Fortune magazine’s annual list includes everyone from Mary Barra and Indra Nooyi to Sheryl Sandberg and Reese Witherspoon
These women have already broken the glass ceiling.
Fortune magazine just released its index of the most powerful women in corporate America, a list that’s led by General Motors chairman and chief exec Mary Barra for the third consecutive year. The business title awarded the 55-year-old former engineering major the accolade in part because of her longevity (she’s been at the company for nearly four decades and has outlasted her counterpart at competitor Ford) and strategic positioning of GM to deal with the rise of electric and self-driving vehicles.

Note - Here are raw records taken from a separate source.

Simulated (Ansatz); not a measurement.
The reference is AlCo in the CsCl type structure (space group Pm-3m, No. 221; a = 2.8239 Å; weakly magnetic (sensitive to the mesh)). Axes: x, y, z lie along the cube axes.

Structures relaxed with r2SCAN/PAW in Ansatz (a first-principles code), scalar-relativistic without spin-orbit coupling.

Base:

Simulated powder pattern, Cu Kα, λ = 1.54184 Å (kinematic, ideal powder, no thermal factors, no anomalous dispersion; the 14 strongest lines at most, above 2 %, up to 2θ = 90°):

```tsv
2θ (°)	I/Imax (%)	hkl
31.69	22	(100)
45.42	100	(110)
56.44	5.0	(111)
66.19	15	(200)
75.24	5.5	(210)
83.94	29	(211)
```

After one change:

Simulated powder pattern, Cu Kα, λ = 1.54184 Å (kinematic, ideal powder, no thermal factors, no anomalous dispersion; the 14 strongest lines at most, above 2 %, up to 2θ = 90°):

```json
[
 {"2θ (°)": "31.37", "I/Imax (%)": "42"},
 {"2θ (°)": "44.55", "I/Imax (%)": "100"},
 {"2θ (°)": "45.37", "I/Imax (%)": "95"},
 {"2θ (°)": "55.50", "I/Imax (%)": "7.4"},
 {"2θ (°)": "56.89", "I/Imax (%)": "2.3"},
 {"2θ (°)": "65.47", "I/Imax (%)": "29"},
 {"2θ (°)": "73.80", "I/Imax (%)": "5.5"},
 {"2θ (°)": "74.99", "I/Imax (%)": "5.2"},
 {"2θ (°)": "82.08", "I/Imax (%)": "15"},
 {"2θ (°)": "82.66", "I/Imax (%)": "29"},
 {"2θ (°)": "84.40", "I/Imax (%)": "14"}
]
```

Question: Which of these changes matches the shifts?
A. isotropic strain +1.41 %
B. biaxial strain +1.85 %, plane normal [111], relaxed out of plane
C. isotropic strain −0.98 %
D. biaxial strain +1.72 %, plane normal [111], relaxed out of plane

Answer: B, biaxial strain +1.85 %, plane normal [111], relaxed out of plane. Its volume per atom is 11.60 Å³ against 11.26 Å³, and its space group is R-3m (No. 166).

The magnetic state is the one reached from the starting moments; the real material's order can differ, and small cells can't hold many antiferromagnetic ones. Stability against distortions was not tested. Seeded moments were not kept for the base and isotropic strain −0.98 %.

The magazine’s list is populated with many names a casual reader of the news will be familiar with. Right behind Barra is PepsiCo big Indra Nooyi, who’s maneuvering a beverage maker best known for selling fizzy drinks into the more lucrative health food sector. She’s also the cover star of Fortune’s current print issue. In third and fourth place respectively are Marillyn Hewson, who runs defense contractor Lockheed Martin, and IBM chief Gini Rometty.
The tech world is relatively well represented on this index, which includes Facebook’s Sheryl Sandberg, Google’s cost-cutting CFO Ruth “Vadar” Poret, Hewlett Packard Enterprises’ Meg Whitman, Apple retail boss Angela Ahrendts and YouTube’s Susan Wojcicki, who’s leading the video streaming platform into the original programming battle. Conspicuously missing however, is former Yahoo! CEO Marissa Mayer, who last appeared on the list in 2015; she left the company this summer after the once high-flying tech giant’s media assets were sold to Verizon.
Other ladybosses come from businesses that generally shy away from the spotlight. Fidelity Investments chairman and CEO Abigail Johnson is in fourth spot, while military contractor Phebe Novakovic, JPMorgan Chase’s CFO Marianne Lake and Hershey’s president Michele Buck are also scattered among the fifty. Less glamorous companies like Best Buy (executive veep Shari Ballard), Home Depot (top exec Crystal Hanlon) and Staples (chief Shira Goodman) also have a claim.
As a bonus choice, Fortune included actress and entrepreneur Reese Witherspoon in 51st place. This isn’t entirely surprising: more than 15 years after her breakthrough on “Legally Blonde,” Witherspoon has developed a reputation as a savvy businesswoman. Her Pacific Standard production company is behind hits like “Big Little Lies” while Witherspoon’s retail brand Draper James is a very visible representative of sunny Southern style. “Between her ever-expanding business empire and her emergence as an advocate for telling women’s stories, Witherspoon is a perfect bonus pick,” the magazine’s editors wrote.